If $A=\begin{bmatrix} 1 & 2 \\ 5 & 4 \end{bmatrix}$, find a non singular matrix $P$ such that $P^{-1}AP=\begin{bmatrix} 6 & 0 \\ 0 & -1\end{bmatrix}$.
I let $P=\begin{bmatrix}a & b \\ c & d\end{bmatrix}$, so that $P^{-1}=\dfrac{1}{ad-bc}\begin{bmatrix} d & -b \\ -c & a \end{bmatrix}$ and I put it in the equation, but as expected, it will get tedious because of two degree terms. I couldn't think of any other method to solve it. I then tried to pre-muliply with $P$ in the equation to get $AP=P\begin{bmatrix} 6 & 0 \\ 0 & -1\end{bmatrix}$ and then letting again $P=\begin{bmatrix}a & b \\ c & d\end{bmatrix}$, but here though I am getting simple linear equations, but they are only two instead of four, namely $5a=2c$ and $b=-d$. So, this too fails.

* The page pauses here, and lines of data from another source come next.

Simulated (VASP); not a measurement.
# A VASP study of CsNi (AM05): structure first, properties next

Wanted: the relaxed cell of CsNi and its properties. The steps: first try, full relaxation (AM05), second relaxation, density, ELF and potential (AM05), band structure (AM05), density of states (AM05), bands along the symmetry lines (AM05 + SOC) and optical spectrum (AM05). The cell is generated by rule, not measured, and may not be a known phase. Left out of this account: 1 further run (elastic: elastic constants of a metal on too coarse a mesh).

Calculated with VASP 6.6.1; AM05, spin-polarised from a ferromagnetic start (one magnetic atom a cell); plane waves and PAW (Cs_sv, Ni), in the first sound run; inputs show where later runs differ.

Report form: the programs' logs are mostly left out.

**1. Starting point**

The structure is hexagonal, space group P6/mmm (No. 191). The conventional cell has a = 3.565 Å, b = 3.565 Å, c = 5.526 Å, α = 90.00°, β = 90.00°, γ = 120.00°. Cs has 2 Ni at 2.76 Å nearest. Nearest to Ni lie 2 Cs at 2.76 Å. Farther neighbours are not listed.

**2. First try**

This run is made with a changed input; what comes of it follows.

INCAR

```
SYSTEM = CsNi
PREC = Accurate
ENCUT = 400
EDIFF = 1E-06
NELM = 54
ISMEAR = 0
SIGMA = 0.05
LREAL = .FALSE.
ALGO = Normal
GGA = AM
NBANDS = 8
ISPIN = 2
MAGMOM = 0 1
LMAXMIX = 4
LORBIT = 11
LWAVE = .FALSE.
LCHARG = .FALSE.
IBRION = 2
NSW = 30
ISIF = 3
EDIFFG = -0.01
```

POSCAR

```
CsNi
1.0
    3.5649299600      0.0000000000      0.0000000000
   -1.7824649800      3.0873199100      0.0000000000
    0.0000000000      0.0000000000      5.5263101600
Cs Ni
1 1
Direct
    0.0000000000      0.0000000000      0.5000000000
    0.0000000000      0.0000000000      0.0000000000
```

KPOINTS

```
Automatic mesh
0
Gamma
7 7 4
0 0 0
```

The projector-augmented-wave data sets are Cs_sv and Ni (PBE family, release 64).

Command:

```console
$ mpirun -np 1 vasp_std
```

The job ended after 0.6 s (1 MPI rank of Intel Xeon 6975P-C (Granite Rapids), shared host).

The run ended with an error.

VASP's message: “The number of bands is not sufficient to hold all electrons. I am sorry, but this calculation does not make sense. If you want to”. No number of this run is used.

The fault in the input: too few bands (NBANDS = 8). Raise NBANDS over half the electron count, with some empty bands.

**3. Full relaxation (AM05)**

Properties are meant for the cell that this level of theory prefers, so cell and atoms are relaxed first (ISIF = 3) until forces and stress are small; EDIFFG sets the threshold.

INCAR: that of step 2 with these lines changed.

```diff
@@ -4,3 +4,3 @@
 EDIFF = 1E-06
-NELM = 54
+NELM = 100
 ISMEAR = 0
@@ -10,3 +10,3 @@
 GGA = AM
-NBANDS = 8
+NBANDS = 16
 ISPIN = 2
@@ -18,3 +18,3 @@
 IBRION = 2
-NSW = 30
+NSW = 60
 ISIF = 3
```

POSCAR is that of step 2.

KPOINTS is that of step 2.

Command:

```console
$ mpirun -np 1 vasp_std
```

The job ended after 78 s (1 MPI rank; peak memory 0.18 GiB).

I wanted to express $P$ solely in terms of $A$, $A^{-1}$ by some kind of manipulation in the original equation but couldn't think of any. I am sure there would exist a simple method for this. So, any hints?
Best Answer
Notice that $A$ has eigenvalues $\lambda_1=6$ and $\lambda_2=-1$. This suggests proceeding by diagonalizing $A$. For a $n\times n$ matrix $A$, if one has eigenvalues $\lambda_1,\lambda_2,\dots,\lambda_n$ (they don't have to be distinct) with $n$ linearly independent eigenvectors, then one has that $$\begin{bmatrix} \lambda_1 & 0 & \cdots & 0 \\ 0 & \lambda_2 & \cdots & 0 \\ \vdots & \vdots & \ddots & \vdots \\ 0 & 0 & \cdots & \lambda_n \end{bmatrix}=P^{-1}AP,$$ where $P=\begin{bmatrix} \mathbf{v}_1 & \mathbf{v}_2 & \cdots & \mathbf{v}_n \end{bmatrix}$ is a matrix consisting of eigenvectors $\mathbf{v}_1,\mathbf{v}_2,\dots,\mathbf{v}_n$ corresponding to $\lambda_1, \lambda_2,\dots,\lambda_n$ respectively.
Hence, for our specific problem, we have that (this is one specific choice of eigenvectors, one could also take any non-zero scalar multiple) $$\mathbf{v}_1=\begin{bmatrix} 2 \\ 5 \end{bmatrix},\quad \mathbf{v}_2=\begin{bmatrix} -1 \\ 1 \end{bmatrix}.$$ Hence a possible matrix $P$ is given by $$P=\begin{bmatrix} 2 & -1 \\ 5 & 1 \end{bmatrix}.$$
Alternatively, proceeding by your method, you obtained the linear system (which was done correctly) $$\begin{cases} 5a=2c, \\ b=-d, \end{cases}$$ which has infinitely many solutions (it is a consistent linear system of nullity $2$), but if you fix for instance $c=5$ and $d=1$, you will get the same $P$ I have obtained. In fact, you could pick $P$ to be any matrix of the form (you can obtain this by fixing $c=\alpha$ and $d=\beta$) $$P=\begin{bmatrix} 2\alpha & -\beta \\ 5\alpha & \beta \end{bmatrix},$$ where $\alpha,\beta\neq 0$.